A new documentary film has just been completed about the late artist and builder Mike Kahn, Lloyd’s cousin. Here’s a trailer:
Eliphante, Mike’s first major building, was constructed in three years. It was built out of “…adobe, wood, stone, ferro-cement and glass.” To enter, you wind through a sculptural painted tunnel into a room with stone floors, steps, terraces, and a multi-colored profusion of stained glass.
The center of the large glass wall ended up looking (unintentionally) like an elephant. A friend came by one day, looked at it, and said “Eliphante,” and so the building was named. There is a large pond outside Eliphante, a solar-heated shower building, an underground kiva and sculptures of rock, mirrors, and found objects throughout the grounds.
“When we started to build living space, we decided to make it an art form.” –Michael Kahn
Brief History of Eliphante
In the late 1970’s, Michael Kahn and Leda Levant, while living in Sedona, met a couple in Cornville who owned acreage along Oak Creek and invited Michael and Leda to live as caretakers on a uniquely isolated riparian section of property.
Being an artist, Michael immediately began invoking some of his painting aesthetics into a third dimension, transforming natural features such as stone and river wood into surreal, fluid, cavern-like structures coated in high-vibrational colors.
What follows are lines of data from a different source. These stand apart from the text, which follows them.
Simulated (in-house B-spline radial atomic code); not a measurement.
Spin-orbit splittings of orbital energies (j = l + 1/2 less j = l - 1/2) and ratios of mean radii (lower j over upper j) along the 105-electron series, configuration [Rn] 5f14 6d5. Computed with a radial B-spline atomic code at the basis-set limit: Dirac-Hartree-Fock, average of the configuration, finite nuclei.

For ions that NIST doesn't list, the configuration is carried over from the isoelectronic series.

For 28 years, Michael built these structures with the help of his wife and friends. His work seems more shamanic than artistic as his methodology defied convention. Michael never explained his creation, it just is. The most significant of his sculptural work is the half subterranean structures of Eliphante the first experimental building, Pipedreams, the art gallery, and Hippodome, where the couple lived. In between the buildings, stone paths cut through a natural, yet sculpted environment. Any possible insights from those who knew him elude the logical mind.
During their years creating Eliphante, it was a magical environment full of spontaneous social interaction that left the most endearing and unforgettable memories for those involved with it. The art and spirit of this place has drawn enough attention and interest that it has been written about and photographed for publication in The New York Times, Arizona Highways, The Arizona Republic and The Noise (Saving Eliphante, by Ellen Jo Roberts).
Since Michael passed on in 2007, it is the mission of Eliphante, Ltd. — a 501(c)(3) non-profit organization, that his fantasy be shared, to inspire a new beginning, where the realm of pure imagination and possibility may open the door to future dreaming by visitors and residents alike.